Matthew Maher is a brave man. Along with three other members of the Civilians investigative theater troupe, founded in 2001 and based here in Brooklyn, Mr. Maher interviewed his parents about their marriage and subsequent divorce for a new project entitled You Better Sit Down: Tales From My Parents’ Divorce. The group is known for creating theater based on real life, as it did with Brooklyn At Eye Level, which tells the story of the much-disputed Atlantic Yards from various perspectives.
You Better Sit Down, directed by Anne Kauffman, aims to be an interactive and unique event in the world of theater, and promises to “reveal the stories behind the statistics.” During a two night run at Galapagos Art Space in Dumbo later this week, the show will be filmed and edited for online release, ensuring that these precious rare moments of honesty will flourish on the internet. Mr. Maher will portray his own parents’ story, as will fellow actors Caitlin Miller, Jennifer Morris and Robbie Sublett. Brooklyn The Borough got a chance to email with Mr. Maher about creating a performance that hits so close to home.
Brooklyn The Borough: The play is based on your own parents’ experiences with divorce – and, to gather material for the work, you all interviewed your mothers and fathers about their divorce. How was this process? Are you closer to your parents now, or just really, really creeped out?
Matthew Maher: A little from column A and a little from column B. A lot of the stuff I already knew (after all, I was there for most of it) but there were definitely some surprising gems. It’s surprising and a little disturbing to see your parents in such a new light–to imagine them as being my age or younger, falling in love, getting upset, etc. But overall it was a unifying experience for sure. We’ll see how I feel after they see the show.
Brooklyn The Borough: With temporary wedded bliss and subsequent early divorce debacles saturating pop-culture, do you think we have more interest in the topic of divorce today than ever before? Is divorce 2009’s zeitgeist?

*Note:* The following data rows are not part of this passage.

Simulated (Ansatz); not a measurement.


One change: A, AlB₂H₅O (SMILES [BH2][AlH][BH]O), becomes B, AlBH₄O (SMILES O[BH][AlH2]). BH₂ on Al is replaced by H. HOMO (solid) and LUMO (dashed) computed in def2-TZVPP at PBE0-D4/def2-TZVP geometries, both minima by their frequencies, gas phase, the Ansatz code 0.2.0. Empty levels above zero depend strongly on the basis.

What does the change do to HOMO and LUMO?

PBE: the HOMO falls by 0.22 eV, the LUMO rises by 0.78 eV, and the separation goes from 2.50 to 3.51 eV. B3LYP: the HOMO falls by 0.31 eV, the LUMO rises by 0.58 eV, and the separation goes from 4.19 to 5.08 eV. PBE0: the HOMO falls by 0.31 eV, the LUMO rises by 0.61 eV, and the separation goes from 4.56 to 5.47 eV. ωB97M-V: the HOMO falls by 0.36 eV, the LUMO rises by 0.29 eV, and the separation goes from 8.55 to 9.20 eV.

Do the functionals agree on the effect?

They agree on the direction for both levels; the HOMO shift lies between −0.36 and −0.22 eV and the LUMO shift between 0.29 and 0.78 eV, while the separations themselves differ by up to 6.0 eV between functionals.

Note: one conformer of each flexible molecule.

MM: It’s been in the zeitgeist for a while, I think. When our parents were getting divorced, it was just becoming the relatively common thing it is now. What’s more the zeitgeist, I think, is that the children of divorced parents are now of “marrying age”: knowing, on the one hand, that marriage is not all its cracked up to be–it’s no guarantee of anything–but on the other hand, in many cases, still yearning for love and commitment and stability. Even in the most unlikely cases, I don’t think anyone is deeply shocked when a couple in a magazine breaks up. It often confirms what our cynical minds believe, even as our optimistic hearts hope for the best.
Brooklyn The Borough: Do you think (based mostly on silly stereotypes) that Brooklynites have a different relationship towards divorce than Manhattanites? We do have a different marriage rate, different birth rates, and different divorce rates than our urban island counterparts – do you think this affects our borough’s feelings towards divorce – and do you think it will affect your audience’s reaction to the show?
MM: I’m not sure. I really don’t know the statistics or history or what they mean in terms of New York. I can say that all my married friends live in Brooklyn because you get more space for less money–or at least you used to–and for the people I know, there’s an overall perception that one moves to Brooklyn to live a more domestic life…so…beyond that I can’t say. But the show is built to engage people no matter where they stand: recently married, long-time divorcees, committed bachelors…we’re ready for whatever people are bringing to the table.
Brooklyn The Borough: Is the key to marriage just sticking it out and having a lot of room in your heart to forgive? After working through all the material you’ve gathered, interviewing your parents, rehashing failed marriages, finding silver linings, what’s the real lesson learned here? Is wedded bliss possible? Or should we just jump in, pray, and at least celebrate the good shows we can get out of our (and others’) marital mistakes?
MM: All of the above. I mean, the show doesn’t really suggest any solid ideas about how to have a successful relationship. If anything, it reaffirms that successful relationships, like the people in them, are a mystery; a complex and beautiful mystery, but still a mystery. Everyone we interviewed for this show embarked on a grand endeavor, with their whole selves, hoping for the best. In that context, words like “mistakes” or “failure” or even “success” kind of lose their relevance. However it worked out, they all gained greater clarity about who they were and what they wanted from other people. That, and they had some kids that they’re fond of, or at least that’s what they tell us. We’ll see how they feel about it after they see the show.